Edith Runekill drives silently a while. She hears a siren off in the distance, in the direction of New Luskan, and speeds up.
Grim glances towards the mirror at the sound of the sirens, then back out at the fields and takes another swig from her flask
Edith Runekill: "It's just... this place is always gonna be the context I came from. A lot's changed about me since I left-- or even before I left, in the run-up to making that choice-- but I still got a lot of it in me, too. I talk Plaguelands. I still get a thrill outta driving like I am right now, all alone on the road. I still believe in Auril, even if... even if Pastor Jack tried to hurt me...? I still look at this landscape and think home. But it's not, it's not, it's not."
Grim: "S'where you come from. Like I come from the far out desert, no matter how far I go." She's staring off at the endless fields in the dark. "I come out've ash 'n ghosts, 'n that sticks. Don't matter where you live after. But it matters how y'choose to live, after."
Edith Runekill: "Yeah... and. And I case how I chose to live, in the end, was in the city. Even though it's somewhere where the stars don't shine, where everyone's all cramped together, where there's smog in the air."
"Or... or no. Maybe what I really chose... was this."
"Chasing Szass Tam halfway across Faerun."
"Since it seems... like the right thing to do?"
"I dunno."
Grim smiles a little
Grim: "Don't know myself, Runekill. But I know I don't regret a second, bein' out here with y'all."
Edith Runekill: "I... regret a few seconds, maybe. Like when I jumped outta that car."
"And frankly I regret thinking going out here again would be a good idea at all?"
"But... but I don't regret... I don't regret this."
"This... whole... thing..."
Grim snorts and glances at Edith
Grim: "Y'gave it your best. Don't ever go havin' regrets on that account."
"Truth be told, I wish I could go on with the. uh..." she trails off searching for a word. "The...faith you got."
"In people. In places. In history turnin' out right."
"I got no faith in folks. S'how it took me so long comin' around to all y'all."
They finish their heart-to-heart by noticing the police are behind and closing in. Being the only speeding car on the road near a scene of wanton arson has a way of making you a target.
Grim glances at the police lights in the mirror and purses her lips
Grim: "Shit, we gotta lose this heat."
"Else Syd'll be real disappointed."
Edith Runekill: [Infernal] "Shit, I thought they'd still be back in town..."
[Infernal] "Fucking shit-ass fucking pigs fuck them."
[Common] "Don't worry, I'm sure we can shake 'em."
Grim glances at Edith. She has no idea what any of those words mean, but it's weirdly hot.
Grim will never admit it
Grim: "You done this before?"
Edith Runekill: "...no. Not... not as such."

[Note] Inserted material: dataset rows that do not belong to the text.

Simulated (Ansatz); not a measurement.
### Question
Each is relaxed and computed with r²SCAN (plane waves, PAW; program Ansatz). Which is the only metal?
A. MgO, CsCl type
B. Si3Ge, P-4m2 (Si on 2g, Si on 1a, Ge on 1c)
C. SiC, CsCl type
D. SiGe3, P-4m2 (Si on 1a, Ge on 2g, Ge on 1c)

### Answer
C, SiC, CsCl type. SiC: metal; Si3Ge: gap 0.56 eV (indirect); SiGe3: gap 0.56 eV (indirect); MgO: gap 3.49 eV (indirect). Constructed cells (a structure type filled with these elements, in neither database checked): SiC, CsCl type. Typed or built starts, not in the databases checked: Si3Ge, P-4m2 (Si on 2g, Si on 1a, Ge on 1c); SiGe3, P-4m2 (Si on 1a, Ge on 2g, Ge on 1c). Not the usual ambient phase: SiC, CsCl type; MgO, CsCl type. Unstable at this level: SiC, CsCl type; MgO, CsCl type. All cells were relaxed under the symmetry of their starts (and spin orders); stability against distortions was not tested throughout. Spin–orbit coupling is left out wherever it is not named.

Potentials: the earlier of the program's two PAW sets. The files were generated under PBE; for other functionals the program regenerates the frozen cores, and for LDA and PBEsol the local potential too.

"I know some side-roads, though."
Grim: "Alright, so let's get it right first time."
Grim nods to Edith and sits forward, squinting at the stars to get a bearing on where they are
Edith Runekill makes a truly alarming hairpin turn past a billboard for fantasy Burmashave onto a rocky dirt road.
Grim hollers despite herself. Blood will out.
Edith Runekill: "This oughta loop back around to the motel... trouble is I don't know if the cops know to look this way..."
Grim shifts up to sit on the passenger side door, leaning over to sight along her rifle at the pursuing cars
Grim: "Don't go leadin' them to the others, we got this."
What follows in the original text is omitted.